The mainframe modernization platform is released in preview mode.
During re:invent 2021 this week, AWS launched the AWS Mainframe Modernization platform. The platform provides new and important pieces of functionality which are worth mentioning. The value proposition is that it can possibly cut your mainframe migration time to the cloud by 2/3, and deliver on cloud-based security, elasticity, and high availability.
Advantages of AWS Mainframe Modernization
This should appeal to the significant number of current and potential new customers that still rely on mainframe technology for critical workloads. Mainframe-related projects are in general difficult projects due to the age of the applications, the technologies involved, as well as the very real problem of a mainframe specialist talent shortage due to retirement.
The AWS Mainframe Modernization platform provides the opportunity to accelerate your migration project, reduce costs, remove vendor lock-in, modernize critical workloads and attract new talent to carry the implementation.
How does AWS Mainframe Modernization work?
The platform provides two general ways to approach mainframe to cloud migrations.
Re-platform your application
Re-platform is the “lift and shift” approach of migrating your mainframe application to the cloud where the centerpiece is an AWS-based mainframe-compliant run-time environment along with development, testing, and deployment tools.
Also, worthy of note are the tools to perform assessments and analysis of mainframe applications providing visibility to details that help decide which approach is best, as well as obtain a recommended plan.
This is in line with AWS sharing its accumulated experience and best practices with other customers through a recommended plan. Customers like the New York Times, Kmart Australia, and the US Air Force have public case studies of their experience with mainframe modernization projects and AWS.
Refactor your application
The second approach to mainframe modernization is to refactor your application to a more modern architecture, language, and implementation.

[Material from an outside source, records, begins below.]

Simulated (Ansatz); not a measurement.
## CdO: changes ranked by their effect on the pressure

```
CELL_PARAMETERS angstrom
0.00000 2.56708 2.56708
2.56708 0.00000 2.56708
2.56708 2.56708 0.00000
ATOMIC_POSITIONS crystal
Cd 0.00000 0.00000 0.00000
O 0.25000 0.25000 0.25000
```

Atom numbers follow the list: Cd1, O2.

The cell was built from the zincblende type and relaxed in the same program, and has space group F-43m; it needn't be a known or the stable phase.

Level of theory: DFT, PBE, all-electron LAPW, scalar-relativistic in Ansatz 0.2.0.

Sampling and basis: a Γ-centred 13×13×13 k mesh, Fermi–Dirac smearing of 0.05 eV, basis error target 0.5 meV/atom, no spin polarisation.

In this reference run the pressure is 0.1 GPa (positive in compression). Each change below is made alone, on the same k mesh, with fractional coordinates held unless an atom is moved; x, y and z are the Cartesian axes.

You get developer tools like compilers to convert code from COBOL or PL/1 to Java and modernize your application perhaps to a microservices architecture.
The platform implements a pipeline for continuous integration and continuous delivery (CI/CD) for your re-factored applications.
It’s not unusual for mainframe-related projects to have completion estimates measured in years, not months. The procedures to analyze the applications, define dependencies, perform the changes, and finally test all the moving parts, take time and attention to detail.
The AWS Migration Hub integrates with the platform to provide a unified place to track the status of your migration and progress.
The AWS Mainframe modernization platform allows customers with mainframe workloads to leverage AWS experience with mainframe migration solutions – increasing speed, reducing cost, and opening legacy application work to a newer generation of developers. I’m looking forward to reading about other customer success stories using these tools.